Frieson was a sailor on the battleship USS Pennsylvania that was bombed in its dry dock at Pearl Harbor on Dec. 7, 1941.
He was one of nine Navy, Army and Marine survivors attending a 60th Pearl Harbor anniversary commemoration Wednesday on the battleship New Jersey. On the other side of the world, the United States was fighting a war against a regime in Afghanistan that has been backing and harboring terrorists.
The New Jersey, which was being built at the former Philadelphia Naval Shipyard at the time of the Pearl Harbor attack, was launched in 1942 on the first anniversary of that attack. It headed to the Pacific in late 1943, where it earned nine of its 19 campaign stars for combat against the Japanese in 1944 and 1945.

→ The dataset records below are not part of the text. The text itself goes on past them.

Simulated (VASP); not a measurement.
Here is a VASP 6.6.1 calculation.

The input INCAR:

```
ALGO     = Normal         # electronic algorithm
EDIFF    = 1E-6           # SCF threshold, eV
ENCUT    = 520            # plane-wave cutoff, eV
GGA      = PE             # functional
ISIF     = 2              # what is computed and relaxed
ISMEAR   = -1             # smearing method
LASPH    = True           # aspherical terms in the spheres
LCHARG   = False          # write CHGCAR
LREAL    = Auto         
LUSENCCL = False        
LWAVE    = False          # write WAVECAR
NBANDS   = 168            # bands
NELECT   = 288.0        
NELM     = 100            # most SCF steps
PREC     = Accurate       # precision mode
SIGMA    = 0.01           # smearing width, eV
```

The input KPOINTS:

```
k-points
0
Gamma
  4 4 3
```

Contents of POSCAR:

"It's an enemy every bit as evil as the Pearl Harbor generation confronted," Rep. Rob Andrews, D-N.J., said Wednesday of terrorist Osama bin Laden and his al-Qaida organization. Roberts was speaking from a podium above the ship's main deck to a crowd of about 700, some of them on the pier.
"The challenge is to rise to the standard set by those at Pearl Harbor," Roberts said. "For those who strike terrorism around the the world, we are sending this message loud and clear: We will find you and we will deal with you. Your day is over."
Pearl Harbor survivor and speaker Domenic Gentile of Pine Hill said he has a strong, abiding love of country. " This country is the closest thing to heaven on this mortal soil. May those who gave their lives rest in eternal tranquillity," said Gentile, a Marine who was strafed by by Japanese planes that flew over his tent in a field as bombs hit other U.S. military installations outside the harbor.
Some cried as Philomena Rose of Blackwood sang "America the Beautiful" and ``God Bless America" to end the program.
Christine Ott, 18, of Haddon Township, is one of the Camden County Vocational Technical School students in Sicklerville who make a ceremonial wreath for the event each year.
"We work hard on it, and it's great to come out to something that is in memory of a great tragedy," she said.